In motion practice over the adequacy of a production, the Plaintiffs were able to show that the Producing Party did not produce 18 email messages that were produced by a third-party.
As such, the Plaintiff sought production of search efficiency reports that was conducted as an audit and investigation by two law firms for the Producing Party. The goal was to identify the missing discovery from the production, opposed to the specifics of the Producing Party’s discovery efforts. Freedman v. Weatherford Int’l, 2014 U.S. Dist. LEXIS 133950, at *7-8 (S.D.N.Y.Sept. 12, 2014).
Judge Francis stated that “suggested remedy is not suited to the task,” because only three of the eighteen email messages would have been identified by the search terms used in the audit investigation. Freedman, at *8.
The Plaintiff’s argument focused on that the information produced by third-parties should have been produced by the Producing Party, opposed to whether the requested searches would have identified the missing information. Freedman, at *9. According to the Defendants, only one unproduced document would have been identified from the requested searches. Id.

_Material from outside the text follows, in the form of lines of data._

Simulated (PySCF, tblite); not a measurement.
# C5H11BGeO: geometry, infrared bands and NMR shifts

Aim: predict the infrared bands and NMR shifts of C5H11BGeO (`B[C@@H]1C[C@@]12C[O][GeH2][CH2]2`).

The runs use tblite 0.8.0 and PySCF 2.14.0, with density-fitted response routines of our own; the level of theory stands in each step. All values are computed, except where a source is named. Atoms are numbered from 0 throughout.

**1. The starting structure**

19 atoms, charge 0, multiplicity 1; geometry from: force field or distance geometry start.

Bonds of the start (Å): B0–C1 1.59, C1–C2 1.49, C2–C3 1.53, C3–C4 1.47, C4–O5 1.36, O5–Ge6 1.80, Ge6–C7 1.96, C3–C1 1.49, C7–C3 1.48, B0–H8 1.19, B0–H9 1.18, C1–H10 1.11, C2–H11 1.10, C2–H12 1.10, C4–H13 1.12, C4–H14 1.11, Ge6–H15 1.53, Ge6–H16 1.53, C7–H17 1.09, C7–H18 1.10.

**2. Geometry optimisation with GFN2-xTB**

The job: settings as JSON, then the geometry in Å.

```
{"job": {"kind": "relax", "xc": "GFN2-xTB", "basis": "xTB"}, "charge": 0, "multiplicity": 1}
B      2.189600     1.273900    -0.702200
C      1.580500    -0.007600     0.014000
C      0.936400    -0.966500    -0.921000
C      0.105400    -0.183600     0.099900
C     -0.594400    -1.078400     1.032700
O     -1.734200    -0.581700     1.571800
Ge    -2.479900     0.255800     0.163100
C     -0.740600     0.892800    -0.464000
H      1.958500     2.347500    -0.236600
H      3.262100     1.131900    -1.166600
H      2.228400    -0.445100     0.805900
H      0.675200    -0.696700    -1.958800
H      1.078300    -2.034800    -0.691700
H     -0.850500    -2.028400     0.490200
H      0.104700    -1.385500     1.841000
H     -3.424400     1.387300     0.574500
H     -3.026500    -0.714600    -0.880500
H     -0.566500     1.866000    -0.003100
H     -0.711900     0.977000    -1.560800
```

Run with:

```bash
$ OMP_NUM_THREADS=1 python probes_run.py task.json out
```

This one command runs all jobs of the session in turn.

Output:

The Producing Party had reviewed “millions of documents” and produced “hundreds of thousands” of documents that totaled nearly 4.4 million pages. Citing to the “proportionality rule” from the Federal Rules of Civil Procedure, the Court invoked the maxim the Rules “do not require perfection.” Freedman, at *9, citing Moore v. Publicis Groupe, 287 F.R.D. 182, 191 (S.D.N.Y. 2012).
The Court stated it was “unsurprising that some relevant documents may have fallen through the cracks;” however, the remedy sought would unlikely cure any production defects. As such, the Court denied the production of the search report. Freedman, at *9-10.
Bow Tie Thoughts
Judge Francis’ opinion puts very proportional view of challenging production adequacy: you first have to demonstrate a production is inadequate and then demonstrate the remedy makes sense. Proving three email messages were missing out of thousands does not justify conducting searches that would not produce any missing information. The remedy has to be proportional to problem.
Proportionality is a balancing of interests. Do 18 missing emails out of thousands justify new searches? Well, if those 18 emails were the key smoking gun messages, maybe. Ask Rosemary Woods or Lois Lerner about missing information.
The message I take away from Judge Francis’ opinion, is that if you have emails from a third-party that show a production deficiency, you have to offer a proportional remedy. If the offer is for additional searches that would only produce one or two of the missing emails, that is not a proportional remedy. Alternatively, if you proffer search terms that would have generated “hits” on 17 out of 18, maybe that would tip the scales in favor of running additional searches. At the end of the day, the effort sought has to have value to the case and not be an experiment in futility.